Sunoco markets gasoline and middle distillates, and offers a broad range of convenience store merchandise
through a network of 4,921 retail outlets in 23 states primarily on the East Coast and in the Midwest United
States (see “Retail Marketing” below).
Sunoco owns, principally through Sunoco Logistics Partners L.P. (a master limited partnership) (the
“Partnership”), a geographically diverse and complementary group of pipelines and terminal facilities which
transport, terminal and store refined products and crude oil. Sunoco has a 31 percent interest in the Partnership,
which includes a 2 percent general partnership interest (see “Logistics” below).
Sunoco owns and operates facilities in Philadelphia, PA and Haverhill, OH, which produce phenol and
acetone. In March 2010, Sunoco sold its polypropylene chemicals business with facilities in LaPorte, TX, Neal,
WV and Marcus Hook, PA (see “Chemicals” below).

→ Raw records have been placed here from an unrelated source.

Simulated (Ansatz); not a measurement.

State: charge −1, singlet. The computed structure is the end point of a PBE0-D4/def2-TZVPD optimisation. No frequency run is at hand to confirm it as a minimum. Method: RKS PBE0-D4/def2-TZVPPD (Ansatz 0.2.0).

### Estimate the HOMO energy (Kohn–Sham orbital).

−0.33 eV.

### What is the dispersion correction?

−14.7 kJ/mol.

Sunoco, through SunCoke Energy, Inc. and its affiliates (individually and collectively, “SunCoke Energy”),
makes high-quality, blast-furnace coke at its facilities in Vansant, VA (Jewell), East Chicago, IN (Indiana
Harbor), Franklin Furnace, OH (Haverhill) and Granite City, IL (Gateway) and produces metallurgical coal from
mines in Virginia and West Virginia primarily for use at the Jewell cokemaking facility. SunCoke Energy is also
the operator and has an equity interest in a facility in Vitória, Brazil (Vitória). Construction is underway for a
cokemaking facility and associated cogeneration power plant to be built, owned and operated by Sunoco in
Middletown, OH, which is expected to be completed in the second half of 2011.
The following are separate discussions of Sunoco’s business segments.
Refining and Supply
The Refining and Supply business manufactures petroleum products, including gasoline, middle distillates
(mainly jet fuel, heating oil and diesel fuel) and residual fuel oil as well as commodity petrochemicals, including
refinery-grade propylene, benzene, cumene, toluene and xylene at its Marcus Hook, Philadelphia and Toledo
refineries. The Company sells these products to other Sunoco business units and to wholesale and industrial
customers.
In December 2010, Sunoco entered into an agreement to sell its Toledo refinery and related crude and
refined product inventories. The purchase price for the refinery is $400 million consisting of $200 million in cash
and a $200 million note due two years after closing. The purchase price of the inventory will be based upon
market prices near the time of closing. The purchase agreement also includes a participation payment of up to
$125 million based on the future profitability of the refinery. The transaction is subject to customary closing
conditions, and is expected to be completed in the first quarter of 2011. The sale of the refinery is expected to
permit the Company to direct resources and management focus toward growing Sunoco’s retail marketing and
logistics businesses. Sunoco does not expect a material impact on its 2011 net income as a result of the closing of
this transaction. At December 31, 2010, the Toledo refinery and its related assets have been classified as held for
sale in the consolidated balance sheet. The results of operations for the Toledo refinery have not been classified
as discontinued operations due to Sunoco’s expected continuing involvement with the Toledo refinery through a
three-year agreement for the purchase of gasoline and distillate to supply Sunoco retail sites in this area.